Re: Permitting non-indirect links from David G. Durand on 1997-01-16 (w3c-sgml-wg@w3.org from January 1997)

From: David G. Durand <dgd@cs.bu.edu>
Date: Thu, 16 Jan 1997 12:16:09 -0500
To: w3c-sgml-wg@www10.w3.org
Message-Id: <v02130506af040b65fdf2@[205.181.197.81]>
At 5:48 AM 1/16/97, Martin Bryan wrote:
>David Durand wrote:
>>>There are two problems with this appoach. One is the need to define entities
>>>for each part of each URL in the BOS or document, and the second is that
>>>each link has to look different so my second link has to read:
>>><a href="http://&base-server2;/&rootpath2;/&that-subject-path;/&that-doc">
>>
>>They only have to look this different if it uses a different server,
>>different root path, different subject path, and different document path.
>
>I was just making it clear to other readers that the entity names you gave,
>which looked very nice for the first example, are not reusable for every URL
>as entities cannot be redeclared within docs. The result is that by the
>100th source of files you get some pretty wierd entity names, and a chance
>of clashing with other entity names in the DTD.
>
>>Declaring entities is no harder than the extra elements that the HyTime
>>approach would require.
>
>I'm not saying it would be - remember that I have said before that entities
>in a BOS are a good way of assigning referencable names to files. The same
>applies to naming reusable fragments of file identifiers, if you are willing
>to live with parsing the entity declarations. The problem is that our
>DTD-less browser would be required to parse the entity declarations to get
>the URLs. I thought we wanted to avoid this.
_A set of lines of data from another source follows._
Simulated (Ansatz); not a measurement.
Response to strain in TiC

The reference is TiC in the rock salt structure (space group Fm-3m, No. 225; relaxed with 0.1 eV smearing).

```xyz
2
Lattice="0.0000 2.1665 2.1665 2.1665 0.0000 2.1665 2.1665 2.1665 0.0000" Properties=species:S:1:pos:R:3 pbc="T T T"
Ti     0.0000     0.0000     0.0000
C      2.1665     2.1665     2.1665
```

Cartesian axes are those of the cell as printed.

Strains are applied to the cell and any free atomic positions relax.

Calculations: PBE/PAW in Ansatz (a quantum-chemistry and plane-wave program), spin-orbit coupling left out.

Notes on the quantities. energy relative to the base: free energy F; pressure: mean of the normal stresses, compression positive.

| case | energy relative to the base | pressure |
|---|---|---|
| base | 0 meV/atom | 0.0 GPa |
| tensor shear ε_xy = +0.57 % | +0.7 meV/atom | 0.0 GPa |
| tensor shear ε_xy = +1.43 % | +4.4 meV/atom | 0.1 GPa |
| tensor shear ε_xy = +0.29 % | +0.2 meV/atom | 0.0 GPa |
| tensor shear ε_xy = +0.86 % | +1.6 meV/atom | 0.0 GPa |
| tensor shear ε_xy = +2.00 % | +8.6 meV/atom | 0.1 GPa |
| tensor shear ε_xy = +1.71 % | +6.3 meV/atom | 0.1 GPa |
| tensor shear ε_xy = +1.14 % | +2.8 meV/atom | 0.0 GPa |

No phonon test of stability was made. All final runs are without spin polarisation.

Well, I want to avoid it because of the extra file-transfers, but if we are
indirecting anyway, there is no problem there. And in any case, all of this
can be done in the document instance, by putting the entity declarations
into the internal subset.

And if the internal subset declares and references a parameter entity with
the redirected entity definitions, you can have the indirection, too!

>>I don't understand this sentence. The above example has a seriws of
>>hard-wired values, and seems utterly equivalent to the following:
>><a URL="http://www.echo.lu/"oii/en/alpha.html#X>
>
>The difference is that I can change one part of the hardwired string without
>changing the whole string: therefore changing all files that have moved
>directory or moved server becomes a lot easier.

I still don't understand. The global change that is going to update all the
occurrences of /oii/en/, could update a URL or an attribute value just as
easily. (Or the editor function could do it, doesn't matter).

One way you're updating a substring in a URL everywhere, the other way,
you're updating an atribute value everywhere. The difference in convenience
seems marginal.

>>I see the breakup of the URL into attribute values, but I don't see that
>>this does anything but save a programmer from writing a 50-line URL parser.
Link management doesn't seem to change on whit to me, just the work of the
parser writer. And most people (not you) recycle URLs via cut-and-paste
from a browser -- they would be _dis_-advantaged by this approach.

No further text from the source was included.